Limbic~Region has asked for the wisdom of the Perl Monks concerning the following question:
All,
Some egg timers look like a scaled down version of an hour glass. There are a number of puzzles for cooking eggs a specified amount of time where the solution isn't obvious. It requires realizing that by turning over two egg timers at the same time when the smaller has finished you can stop the larger and have 2 new amounts to work with.
For instance, given 7min & 4min egg timers, you can split the 7min into 4/3. You can split the 4min into 1/3 by turning it over twice in the time the 7min runs once. Continuing that further you can split the 7min into 1/6 by letting the 1 minute side of the 4 run.
You get the picture.
The challenge is to create a program that  given a target amount and a variable amount of egg timers, will generate solution(s) for the puzzle. All solutions are welcome but nonstraight forward approaches will get creativity bonus points. For those following along at home, adding an explanation in spoiler tags will get you tutelage bonus points.
Update: There are 2 aspects of this puzzle so far that have been interpreted differently. The first is the number of timers. I intended this to be a specific number and not an infinite amount. The second is if timers have to run continously or can be set aside (by turning them on their side). My intention was to allow timers to be stopped for later use. Feel free to intepret the problem any way you want, but these were my intentions.
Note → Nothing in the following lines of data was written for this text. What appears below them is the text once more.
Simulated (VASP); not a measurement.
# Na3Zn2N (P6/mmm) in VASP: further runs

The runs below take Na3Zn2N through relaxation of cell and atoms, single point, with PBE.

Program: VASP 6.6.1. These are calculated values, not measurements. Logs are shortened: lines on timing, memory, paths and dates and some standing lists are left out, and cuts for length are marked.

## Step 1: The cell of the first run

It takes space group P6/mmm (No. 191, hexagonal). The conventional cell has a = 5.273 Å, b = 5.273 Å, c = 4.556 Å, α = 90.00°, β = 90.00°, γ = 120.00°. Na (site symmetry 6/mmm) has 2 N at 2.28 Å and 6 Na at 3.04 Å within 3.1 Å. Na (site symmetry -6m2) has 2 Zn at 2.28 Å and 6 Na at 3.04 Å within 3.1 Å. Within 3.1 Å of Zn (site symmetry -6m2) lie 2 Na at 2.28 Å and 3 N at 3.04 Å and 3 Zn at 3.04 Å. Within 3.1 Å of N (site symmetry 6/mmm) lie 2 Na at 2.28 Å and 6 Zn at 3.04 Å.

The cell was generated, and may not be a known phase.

Update 2: Given an infinite amount of time it may be possible to arrive at any value running timers end to end as it would be by "saving off intermediate values". I don't have proof either way but I suspect some values would only be possible by stopping timers. To force the issue, a nice variation would be to impose an overall time limit for cooking the egg (IOW minimize the overall time). Your choice.
Re: Challenge: Egg Timer Puzzles
by GrandFather (Sage) on May 02, 2006 at 23:42 UTC

Nice challenge, but a number of sample problems would be good as test cases and to indicate a unified way of providing the problem data.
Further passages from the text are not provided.